A separate study by researchers from Northeastern University, Stanford University and University of Maryland released in November also found that more needed to be done by businesses to fix the Heartbleed vulnerability.
In order to fix Heartbleed fully, companies need either to patch or install updated software to their servers, and then change their SSL certificates and private keys, according to Kevin Bocek, vice president of security strategy and threat intelligence at Venafi. (An SSL certificate is a small data file that encrypts data sent over the Internet to keep it secure, and a private key is used to decrypt the data.)
Even once the updated software is installed, companies could be still vulnerable if hackers were able to access the SSL certificate and private key before the vulnerability was fixed.
Another danger of the stolen SSL certificates and private keys is that websites can be spoofed, according to Bocek. Hackers can use the information gained from the Heartbleed vulnerability to set up fake websites that appear to consumers to be real.
"[Full remediation] is taking more time because it's slow to do," said Bocek.
The full dangers of Heartbleed are unknown. While well-known companies have had sensitive information stolen, sometimes in high-profile attacks, determining that a breach was caused specifically by Heartbleed is difficult, said Praetorian's Abraham.

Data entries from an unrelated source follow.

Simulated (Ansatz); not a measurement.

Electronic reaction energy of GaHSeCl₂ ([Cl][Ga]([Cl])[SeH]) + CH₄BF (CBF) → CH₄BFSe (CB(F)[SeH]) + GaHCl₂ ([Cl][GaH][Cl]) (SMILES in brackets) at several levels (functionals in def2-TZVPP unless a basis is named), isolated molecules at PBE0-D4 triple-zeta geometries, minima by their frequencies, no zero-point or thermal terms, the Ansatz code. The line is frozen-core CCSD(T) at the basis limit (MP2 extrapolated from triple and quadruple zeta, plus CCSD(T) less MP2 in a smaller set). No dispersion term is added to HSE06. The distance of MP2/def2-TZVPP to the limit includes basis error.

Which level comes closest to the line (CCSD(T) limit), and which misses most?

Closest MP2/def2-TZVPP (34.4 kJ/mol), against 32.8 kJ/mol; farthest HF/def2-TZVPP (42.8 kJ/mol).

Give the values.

The larger lesson is that businesses need to be better at updating their servers, say cybersecurity experts
"Unfortunately, Heartbleed was just one example of a vulnerability that needs patching and remediation as soon as possible…organizations that don't manage vulnerabilities will fall victim to trivial attacks," said Erik Heidt, a research director for Gartner, a Stamford, Connecticut-based technology research and advisory company.